The Bloc Québécois: rebels without a reason

Triomphalisme canadian

If the Bloc Québécois has not been having an existential crisis, then it's long overdue for one.
Le Journal de Montréal reported Monday that at an emotional caucus meeting before Easter, some Bloc MPs said with distress and chagrin that their party had forgotten its purpose. With Parti Québécois leader Pauline Marois shelving the idea of a third sovereignty referendum, some MPs reportedly complained, the Bloc's only remaining role is to make federalism work better.
Bloc leader Gilles Duceppe and others quickly, flatly denied that any such comments had been made.

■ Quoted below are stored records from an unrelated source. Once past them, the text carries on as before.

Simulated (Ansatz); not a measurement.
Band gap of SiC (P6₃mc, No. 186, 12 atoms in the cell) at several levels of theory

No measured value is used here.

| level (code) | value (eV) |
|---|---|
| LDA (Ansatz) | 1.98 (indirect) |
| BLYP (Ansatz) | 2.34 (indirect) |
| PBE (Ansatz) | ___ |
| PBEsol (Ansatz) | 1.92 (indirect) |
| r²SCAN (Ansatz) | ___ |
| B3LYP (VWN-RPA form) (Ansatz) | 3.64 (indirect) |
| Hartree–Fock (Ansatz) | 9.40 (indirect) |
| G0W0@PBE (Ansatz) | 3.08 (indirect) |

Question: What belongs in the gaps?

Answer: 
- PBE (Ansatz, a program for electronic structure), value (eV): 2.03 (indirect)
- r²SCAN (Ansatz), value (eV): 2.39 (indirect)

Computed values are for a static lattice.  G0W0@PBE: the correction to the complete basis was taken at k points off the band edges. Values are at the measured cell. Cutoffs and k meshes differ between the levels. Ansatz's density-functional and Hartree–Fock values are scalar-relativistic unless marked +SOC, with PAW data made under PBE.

We'll accept that, but we regret it. The Bloc should be asking itself what it's good for. Quebecers should be asking that, too. There is no good answer to that question.
Sovereignty, if it ever happens, will arrive through the deliberate choice of a majority of Quebecers, expressed without ambiguity, and then through negotiations between the Quebec government and Ottawa.
But the Bloc, unique among parties in Parliament, has no hope - literally, has no hope - of forming a government. For decades Bloc MPs have cluttered up Parliament Hill, speaking incessantly of "the best interests of Quebecers" but instead working for the sovereignty movement, which is not at all the same thing.
The Bloc started as a sudden rejection, by the emotional Lucien Bouchard and others, of federalism. It briefly dominated federal politics in francophone Quebec. But now, again, a Canada-wide party is showing Quebecers that being part of the government works just fine.
And so the Bloc finds itself with no role except amassing nice pensions for its MPs. It is now well past time for the Bloc to get out of the way and let Canadian political parties strengthen their Quebec representation. That would be the true best interest of Quebecers.